The following excerpt is from OnLine Learning Habersham.
8. What is The RSS feed?
OLHG753 Lesson 3: Publishing to the Internet using iWeb Objective 8: The learner will define “RSS” and explain the importance of “RSS” linking to the web page. The learner will email this explanation and definition to the Learning Manager. Reference: See the following link: http://en.wikipedia.org/wiki/RSS_(file_format) The above listed reading sounds like a bunch of “techno-ese” or language that might get the casual Internet publisher “mixed up” or frustrated. RSS (Really Simple Syndication) is a type of language that some computer applications communicate with. These applications, which receive the messages, are called “RSS readers” and are used to communicate information via the Internet. RSS capable devices include computer screen savers with RSS reading capabilities, iTunes programs, iPods, Black Berries, and newer cell phones. RSS device users don’t have to open web browsers such as Safari or Internet Explorer each time the user wants to see if a new message is put “out there” on the Internet by some favorite Internet publishing author. So this means frequent viewers can use browsers to go to web pages; however, RSS enabled web pages can also communicate without the viewer having to use a web browser… or for that matter… a computer. RSS viewers may use the normal Internet or the RSS subscriber devices as the RSS users choose for speed and convenience. RSS “feeds” (the automatically downloaded information from the “RSS enabled” web site) can alert the “subscriber” (the person who is a frequent viewer of the information from a particular Internet publisher, author or web site operator). Again the subscriber is automatically alerted with messages from the RSS web site via the subscriber’s computer, iPod, iTunes, RSS enabled cell phone or “Black Berry” type device.

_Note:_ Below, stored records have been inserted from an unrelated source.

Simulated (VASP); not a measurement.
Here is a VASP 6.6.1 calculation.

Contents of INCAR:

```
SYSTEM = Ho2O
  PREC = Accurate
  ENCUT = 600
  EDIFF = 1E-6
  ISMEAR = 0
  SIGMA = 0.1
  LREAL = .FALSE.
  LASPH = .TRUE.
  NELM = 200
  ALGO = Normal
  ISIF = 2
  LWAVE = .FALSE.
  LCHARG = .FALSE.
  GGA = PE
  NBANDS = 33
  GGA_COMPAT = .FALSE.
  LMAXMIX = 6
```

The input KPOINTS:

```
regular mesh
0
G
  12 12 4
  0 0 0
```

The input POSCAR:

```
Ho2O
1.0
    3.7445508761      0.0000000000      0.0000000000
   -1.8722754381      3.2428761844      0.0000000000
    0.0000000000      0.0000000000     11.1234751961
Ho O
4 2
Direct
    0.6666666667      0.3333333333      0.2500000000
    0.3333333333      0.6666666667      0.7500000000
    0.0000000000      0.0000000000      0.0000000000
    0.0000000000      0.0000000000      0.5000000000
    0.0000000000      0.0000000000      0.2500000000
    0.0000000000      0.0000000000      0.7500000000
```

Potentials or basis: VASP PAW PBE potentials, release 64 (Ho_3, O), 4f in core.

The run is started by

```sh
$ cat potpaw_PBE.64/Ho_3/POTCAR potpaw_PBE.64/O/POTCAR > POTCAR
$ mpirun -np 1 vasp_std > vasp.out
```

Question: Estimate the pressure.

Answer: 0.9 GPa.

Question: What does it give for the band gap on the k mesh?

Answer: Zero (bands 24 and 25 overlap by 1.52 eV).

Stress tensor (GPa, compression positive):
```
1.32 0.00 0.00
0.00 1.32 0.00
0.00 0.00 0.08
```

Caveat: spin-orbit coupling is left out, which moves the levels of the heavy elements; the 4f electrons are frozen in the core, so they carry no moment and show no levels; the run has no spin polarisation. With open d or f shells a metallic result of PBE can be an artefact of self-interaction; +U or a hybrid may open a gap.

Most of the time, subscribers to RSS feeds don’t have to pay any money, as would subscribers to newspapers or magazines. Subscribers are simply viewers of web sites who select (click on) buttons that “subscribe” to messages generated from “subscribable” web pages. Great! So after that wordy explanation, what good is this to a teacher? iWeb is an application which adapts beautifully and simply to the RSS process. When using iWeb, the web page creator automatically has the RSS feed buttons built into their blog or pod cast web page templates. The audience members or web page visitors make the decision as to whether the visitor wishes to subscribe to the web page’s RSS feeds. There is nothing more the iWeb web page author has to do as long as the author has entered the correct URL in the “publish to a folder” preferences (We did this in OLHG753 Objective #2). RSS feeds are already included in iWeb templates. RSS feeds can be subscribed to by, let’s say, students and parents so that messages (like “next week’s project” or “school picture day is…”) will automatically go to the parent’s or students’ screen savers, ipods, iTunes or future devices (maybe even cell phones and “black berries’).
In other words, it takes about 3 to five minutes to change the iWeb web site of a HCBOE staff member with an account on the HCBOE web server so that the message from the staff member to the public can be automatically downloaded to many communication devices available to the staff member’s target audience.